Management may spend considerable time and energy making sure that personnel understand one thing when dealing with auditors: specifically answer the question that the auditor asked, not the question the auditor should have asked; and do not volunteer any information.
There is, however, a useful technique that management (and only management) sometimes uses when working with auditors. I prefer to call this seeding the audit results. Similar to the technique of cloud seeding, where rain clouds are seeded with substances to cause them to release rain, management can use audit seeding as a way of ensuring that auditors are aware of specific situations that they are willing to include in their audit report. The purpose of audit seeding is generally the creation of an audit issue that will permit management to prioritize an initiative to improve the business.
For example, external auditors are examining access controls, an area where a security manager has had difficulty obtaining funds to make key improvements. While in a discussion with auditors, the security manager may choose to illuminate particular actions, inactions, or other situations in access control processes or technology that the auditor might not have otherwise noticed.

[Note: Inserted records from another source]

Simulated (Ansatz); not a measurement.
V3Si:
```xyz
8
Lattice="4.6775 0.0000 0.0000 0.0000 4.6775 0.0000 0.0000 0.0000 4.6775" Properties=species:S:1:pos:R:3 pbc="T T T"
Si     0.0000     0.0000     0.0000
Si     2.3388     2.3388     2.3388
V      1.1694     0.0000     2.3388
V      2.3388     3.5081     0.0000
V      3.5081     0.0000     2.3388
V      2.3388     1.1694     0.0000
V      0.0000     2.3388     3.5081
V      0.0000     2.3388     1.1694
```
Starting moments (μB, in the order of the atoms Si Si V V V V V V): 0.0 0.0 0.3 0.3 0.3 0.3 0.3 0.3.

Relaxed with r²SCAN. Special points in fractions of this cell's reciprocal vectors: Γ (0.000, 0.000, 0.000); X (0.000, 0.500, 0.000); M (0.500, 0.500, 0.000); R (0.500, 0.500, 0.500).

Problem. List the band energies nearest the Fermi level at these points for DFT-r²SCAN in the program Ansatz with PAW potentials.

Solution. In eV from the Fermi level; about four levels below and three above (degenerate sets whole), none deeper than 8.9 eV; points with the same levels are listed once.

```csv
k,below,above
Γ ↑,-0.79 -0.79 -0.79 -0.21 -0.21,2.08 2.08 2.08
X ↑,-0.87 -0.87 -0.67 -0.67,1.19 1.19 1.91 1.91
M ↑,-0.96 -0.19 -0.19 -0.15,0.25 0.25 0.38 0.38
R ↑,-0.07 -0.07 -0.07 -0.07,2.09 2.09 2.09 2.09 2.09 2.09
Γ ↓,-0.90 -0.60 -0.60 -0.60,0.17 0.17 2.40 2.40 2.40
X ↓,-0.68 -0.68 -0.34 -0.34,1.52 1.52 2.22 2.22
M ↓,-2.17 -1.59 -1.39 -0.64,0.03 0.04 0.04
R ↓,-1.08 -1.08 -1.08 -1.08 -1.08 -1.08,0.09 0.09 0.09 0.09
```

Persons who are considering audit seeding must have a thorough understanding of the subject matter, the controls being tested, the procedures and technologies in play, the auditing methodology in use, and a bit of grit. Audit seeding may be considered a daring move that may have unforeseen results. Finally, persons considering audit seeding must not make auditors feel they are being manipulated, as this could have greater consequences. Instead, management is simply making auditors aware of an important aspect of a control they are auditing.